Richard_Ngo comments on Richard Ngo’s Shortform

Richard_Ngo 1 May 2020 10:56 UTC
LW: 4 AF: 2
AF
Instead I read it as something like “some unreasonable percentage of an agent’s actions are random”
This is in fact the intended reading, sorry for ambiguity. Will edit. But note that there are probably very few situations where exploring via actual randomness is best; there will almost always be some type of exploration which is more favourable. So I don’t think this helps.
We care about utility-maximizers because they’re doing their backwards assignment, using their predictions of the future to guide their present actions to try to shift the future to be more like what they want it to be.
To be pedantic: we care about “consequence-desirability-maximisers” (or in Rohin’s terminology, goal-directed agents) because they do backwards assignment. But I think the pedantry is important, because people substitute utility-maximisers for goal-directed agents, and then reason about those agents by thinking about utility functions, and that just seems incorrect.
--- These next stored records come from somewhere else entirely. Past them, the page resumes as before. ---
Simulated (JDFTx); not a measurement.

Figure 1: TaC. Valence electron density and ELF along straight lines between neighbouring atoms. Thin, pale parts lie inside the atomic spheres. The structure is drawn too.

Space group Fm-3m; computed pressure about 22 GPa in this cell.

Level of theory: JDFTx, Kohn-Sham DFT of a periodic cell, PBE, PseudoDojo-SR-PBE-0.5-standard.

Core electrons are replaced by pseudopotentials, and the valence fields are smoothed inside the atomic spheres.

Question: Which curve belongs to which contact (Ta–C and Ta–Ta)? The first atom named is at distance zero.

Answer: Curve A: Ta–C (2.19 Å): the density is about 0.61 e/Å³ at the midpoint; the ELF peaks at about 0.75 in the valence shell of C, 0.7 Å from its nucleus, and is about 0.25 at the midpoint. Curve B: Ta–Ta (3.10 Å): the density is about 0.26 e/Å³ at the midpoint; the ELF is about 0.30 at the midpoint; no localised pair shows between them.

And so if I read the original post as “the further a robot’s behavior is from optimal, the less likely it is to demonstrate convergent instrumental goals”
What do you mean by optimal here? The robot’s observed behaviour will be optimal for some utility function, no matter how long you run it.
- Vaniver 1 May 2020 23:49 UTC
  LW: 2 AF: 1
  AF Parent
  To be pedantic: we care about “consequence-desirability-maximisers” (or in Rohin’s terminology, goal-directed agents) because they do backwards assignment.
  Valid point.
  But I think the pedantry is important, because people substitute utility-maximisers for goal-directed agents, and then reason about those agents by thinking about utility functions, and that just seems incorrect.
  This also seems right. Like, my understanding of what’s going on here is we have:
  - ‘central’ consequence-desirability-maximizers, where there’s a simple utility function that they’re trying to maximize according to the VNM axioms
  - ‘general’ consequence-desirability-maximizers, where there’s a complicated utility function that they’re trying to maximize, which is selected because it imitates some other behavior
  The first is a narrow class, and depending on how strict you are with ‘maximize’, quite possibly no physically real agents will fall into it. The second is a universal class, which instantiates the ‘trivial claim’ that everything is utility maximization.
  Put another way, the first is what happens if you hold utility fixed / keep utility simple, and then examine what behavior follows; the second is what happens if you hold behavior fixed / keep behavior simple, and then examine what utility follows.
  Distance from the first is what I mean by “the further a robot’s behavior is from optimal”; I want to say that I should have said something like “VNM-optimal” but actually I think it needs to be closer to “simple utility VNM-optimal.”
  I think you’re basically right in calling out a bait-and-switch that sometimes happens, where anyone who wants to talk about the universality of expected utility maximization in the trivial ‘general’ sense can’t get it to do any work, because it should all add up to normality, and in normality there’s a meaningful distinction between people who sort of pursue fuzzy goals and ruthless utility maximizers.